Proper and fair acknowledgment of religious belief in the classroom is a hot-button issue today. The comments of people weighing in on the subject often come in reaction to reportsoften inaccurateof incidents that appear to cross the line in advocating or restricting religious expression.
Administrators, teachers, parents, and school board members now have a web site they can turn to for guidelines about how to address religion in public schools. After President Clinton discussed the topic in a radio address in December 1999, the Education Department reissued on its web site a series of papers about religion and public schools.
This site, http://www.ed.gov/inits/religionandschools, provides extensive material on students’ religious rights. The site includes downloadable publications for teachers, parents, and mentors, and it also provides links to other related sites.
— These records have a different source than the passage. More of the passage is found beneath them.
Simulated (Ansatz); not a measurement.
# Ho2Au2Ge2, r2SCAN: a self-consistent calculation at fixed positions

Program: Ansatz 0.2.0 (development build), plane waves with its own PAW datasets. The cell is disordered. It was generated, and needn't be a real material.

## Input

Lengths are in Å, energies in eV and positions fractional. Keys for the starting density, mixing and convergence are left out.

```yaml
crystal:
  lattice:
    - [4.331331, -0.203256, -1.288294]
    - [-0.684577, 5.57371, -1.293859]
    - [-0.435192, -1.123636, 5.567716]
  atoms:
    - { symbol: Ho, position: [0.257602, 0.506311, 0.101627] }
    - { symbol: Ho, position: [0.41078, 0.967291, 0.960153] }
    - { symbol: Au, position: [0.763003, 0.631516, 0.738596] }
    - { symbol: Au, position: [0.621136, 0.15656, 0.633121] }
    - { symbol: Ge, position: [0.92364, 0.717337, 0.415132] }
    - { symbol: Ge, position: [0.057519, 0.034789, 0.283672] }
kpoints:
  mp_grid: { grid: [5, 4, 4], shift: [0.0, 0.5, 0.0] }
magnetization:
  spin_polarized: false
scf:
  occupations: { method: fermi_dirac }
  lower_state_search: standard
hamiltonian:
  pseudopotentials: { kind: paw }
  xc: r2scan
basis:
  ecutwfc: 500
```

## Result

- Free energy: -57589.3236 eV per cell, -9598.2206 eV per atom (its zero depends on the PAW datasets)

Meanwhile, the author notes that there has been substantial progress in the last few years toward creating a consensus about how religious activity and beliefs should be handled in schools. A statement issued in 1995 by 24 organizations of widely divergent interests (for example, the Christian Coalition, People for the American Way, and American Association of School Administrators) provides administrators and school board officials with a starting point for a reasoned discussion of the issue. The statement reads, in part, “Public schools may not inculcate nor inhibit religion. They must be places where religion and religious conviction are treated with fairness and respect. Public schools uphold the First Amendment when they protect the religious liberty rights of students of all faiths or none.”
This statement places schools in a “neutral” position on religion, the author says. “But neutrality does not mean ignoring religion,” he adds.